I don't feel too entrenched in this, and Brad's arguments for/against sound reasonable to me. My biggest disagreements are:

I feel as though for unordered is virtually equivalent to foreach (in terms of the syntactic placement of markers) while still resulting in a fairly different loop implementation and optimization opportunity compared to for, so I think it tries to make two fairly distinct things look more similar to one another than we should. Maybe put another way, I think of foreach or "unordered one-task loops" as being more similar to forall than to for semantically, so I'd like the concept to look more distinct from for than for unordered does.

If anything, I see the "unordered one-task loops" more similar to for rather than forall. In my view, vectorization is more of a sequential optimization rather than a parallel pne. I may be in the minority in thinking this, but that's why I think the main concept we discuss is more for-like than forall-like. Another more practical way to look at this is if we were to have foreach loop today, we'd be changing bunch of fors in our code to be foreach, and not touch foralls, right?

It might be argued that for unordered i ... looks too syntactically parallel to for param i ... given that unordered is describing something about the loop's nature while param is describing something about i's declaration (which happens to affect the loop's implementation strategy). Of these four bullets, I don't think this one is a major blocker, but we discussed it, so I wanted to capture it.
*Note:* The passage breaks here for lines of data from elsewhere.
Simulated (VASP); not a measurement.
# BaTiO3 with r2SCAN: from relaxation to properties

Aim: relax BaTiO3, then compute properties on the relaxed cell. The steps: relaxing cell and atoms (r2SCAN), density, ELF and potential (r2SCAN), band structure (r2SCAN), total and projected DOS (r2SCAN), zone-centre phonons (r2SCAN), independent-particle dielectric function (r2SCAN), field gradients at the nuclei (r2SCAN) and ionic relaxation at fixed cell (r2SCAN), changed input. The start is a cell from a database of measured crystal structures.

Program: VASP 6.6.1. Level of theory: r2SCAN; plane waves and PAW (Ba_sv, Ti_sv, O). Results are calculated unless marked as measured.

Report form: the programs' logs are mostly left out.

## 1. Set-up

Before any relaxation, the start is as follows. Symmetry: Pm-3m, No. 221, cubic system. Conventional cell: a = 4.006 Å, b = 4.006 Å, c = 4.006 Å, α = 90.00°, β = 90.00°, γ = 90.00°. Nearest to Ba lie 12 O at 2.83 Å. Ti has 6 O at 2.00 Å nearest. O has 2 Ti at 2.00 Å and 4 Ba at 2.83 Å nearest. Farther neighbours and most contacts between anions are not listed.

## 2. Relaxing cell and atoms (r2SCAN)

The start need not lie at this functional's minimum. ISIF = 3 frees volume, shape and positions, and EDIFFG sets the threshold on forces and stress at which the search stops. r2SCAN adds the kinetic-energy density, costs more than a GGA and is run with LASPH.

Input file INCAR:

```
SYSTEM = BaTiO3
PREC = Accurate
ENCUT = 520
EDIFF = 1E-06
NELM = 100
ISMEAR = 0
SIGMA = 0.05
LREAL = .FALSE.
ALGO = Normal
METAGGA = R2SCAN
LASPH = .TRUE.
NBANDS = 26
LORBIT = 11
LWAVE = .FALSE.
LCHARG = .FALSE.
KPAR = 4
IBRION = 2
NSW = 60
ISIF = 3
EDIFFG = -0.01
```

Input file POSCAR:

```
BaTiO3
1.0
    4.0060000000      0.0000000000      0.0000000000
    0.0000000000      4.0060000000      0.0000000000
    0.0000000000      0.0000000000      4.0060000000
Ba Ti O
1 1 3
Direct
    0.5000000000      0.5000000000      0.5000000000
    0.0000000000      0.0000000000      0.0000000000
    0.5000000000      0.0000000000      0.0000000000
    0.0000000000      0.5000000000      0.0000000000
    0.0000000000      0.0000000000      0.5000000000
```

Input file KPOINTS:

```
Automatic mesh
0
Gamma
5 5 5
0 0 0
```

I am not sure if a follow this, but one can (should?) safely interpret for unordered idx in myIterator() as this loop iterates over "unordered indices". So, the way I see this bullet, it is for for unordered and not against.

From another perspective, one can interpret param in for param idx as something that describes something about the loop's nature (that it is unrolled and not executed as a loop at runtime).

I haven't thought about this parallel between param and unordered until I read your comment, but my reflex was "oh that's great!" :)

mppf commented 3 years ago

for ordered i in myIterator()

I think this is just the same as regular for and so I don't see any need for it to behave differently in any way.

I do like the way that for unordered / forall ordered kindof treats order-independence as its own property (it's "orthogonal"). It doesn't particularly bother me that forall ordered might invoke a different iterator from forall or that for unordered is connecting the idea to for. I mean, foreach and foriter are keywords that connects the idea to for (in a single-word way).

I think my biggest concern with for unordered / forall ordered is that unordered / ordered are more likely to be used as variable/argument names than foreach or foriter are. (@bradcray already brought this up). Related to this is the way that unordered is used as a key term for some manual communication optimization today (e.g. unorderedCopy). We'd have to decide if we want to use the same term for both things (but could rename the package module if needed).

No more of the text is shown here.